4. The Night They Drove Old Dixie Down - The Band [or Joan Baez, your pick!]
In a reassuring effort to let you know that the world has always been pretty sad and fucked up, the Band would like to remind you that "In the winter of '65/ We were hungry, just barely alive." Omg...you mean there was a time when Americans weren't only starving, they were also fighting a war - on their own soil?! Against other Americans?! Gah! The horror! Just when things seem really dire and you want to attempt suicide in the hopes your mortage might be forgiven [I think this only works if you are a 90 year old woman], remember it could be worse. There could be foraging armies to contend with too, not just a housing crisis: "Now I dont mind choppin' wood, and I dont care if the money's no good/ Ya take what ya need and ya leave the rest/ But they should never have taken the very best." By the time Levon Helm starts "swearing by the mud below my feet" you'll be so thankful for running water, electricity and a wardrobe without corsets you'll forget about that mortage.
5. Good Life - Kanye West
This song isn't so much about livin' the good life as it is wanting to live the good life, and in an economic crisis who doesn't want that? Even Kanye has the presence of mind to remind us that "Whether you broke or rich, you gotta get this/ Having money's not everything not having it is." [Though of course, if you watch the video the "this" you gotta get is a hot woman, so that take for what its worth] But as we tend to be reminded every 4 years we Americans are a can-do people, and we can make it on our own if we try. After all, its the man doing his own thing on Main Street not Wall Street that makes this great nation of ours run, so as Kanye says: "go 'head switch the style up/ And if they hate then let 'em hate/ And watch the money pile up." So if making it means dressing like Steve Urkel, wearing funny glasses and talking shit about George W Bush, so be it. Kanye's just happy he thought of it first, because he's laughing all the way to the bank.

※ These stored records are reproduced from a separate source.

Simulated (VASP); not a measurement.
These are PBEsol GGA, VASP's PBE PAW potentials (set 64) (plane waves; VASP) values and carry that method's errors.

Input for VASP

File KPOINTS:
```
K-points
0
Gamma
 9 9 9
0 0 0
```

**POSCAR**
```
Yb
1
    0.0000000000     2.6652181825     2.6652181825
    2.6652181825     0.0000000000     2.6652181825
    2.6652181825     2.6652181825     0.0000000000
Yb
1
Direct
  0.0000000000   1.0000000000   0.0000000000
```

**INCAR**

6 & 7. The Downeaster 'Alexa'/ Allentown- Billy Joel
A Billy Joel double feature!! The only thing doing worse than the auto industry right now is the...fishing industry? Well, I don't know about that, but Billy certainly makes it seem dire. [Rhode Island did just pass Michigan as the state with the highest unemployment rate - so maybe?] The poor captain of the 'Alexa' claims that "Like all the locals here I've had to sell my home/ Too proud to leave I worked my fingers to the bone." Sounds rough man. And if that wasn't enough to make you feel sorry for all the Gorton's Fishermen of the world, he's also "got bills to pay and children who need clothes/ I know there's fish out there but where God only knows/ They say these waters aren't what they used to be/ But I've got people back on land who count on me." Oh, tear. The captain says he "Can't make a living as a bayman anymore" - but then, could you ever?
Billy then takes us from the tapped out waters of New England to Pennsylvania, where "they're closing all the factories down" and "Out in Bethlehem they're killing time/ Filling out forms/ Standing in line." I've never been to Allentown but I am guessing from Billy's song that its basically the Flint of Pennsylvania - which means I will probably never find reason to go there. Though my grandma [the same one who made ketchup soup] came from Pennsylvania and I also heard from her horror stories about coal miners, so any song that says "And we're waiting here in Allentown/ But they've taken all the coal from the ground/ And the union people crawled away" has a special place in my heart. Though if my family tree is any indication, they just moved away to Michigan - where things still sucked. But hey, on the bright side, the Phillies are in the World Series!!
8. Living in the Material World - George Harrison
Material goods suck! Well actually, they sort of don't - but if you don't have any, its a good thing to tell yourself. So when you are living in your cardboard box in your friendly neighborhood Hooverville [Bushville?] let George remind you that no matter what Madonna says it's kind of deadening to your soul to be a material girl: "I got born into the material world/ Getting worn out in the material world/ Use my body like a car/ Taking me both near and far." Take this opportunity to work on your inner self - now that you lost your job you have time for that sort of thing, right? So tap into your inner Job and even though you might "Get frustrated in the material world" remember that losing everything can be a spiritual awakening: "I'm living in the material world/ Living in the material world/ I hope to get out of this place/ by the LORD SRI KRSNA'S GRACE/ My salvation from the material world." Okay fine, it's not the '70s and we're not living in communes and walking around chanting "Hare Krishna" and banging on tambourines anymore, but you get the point.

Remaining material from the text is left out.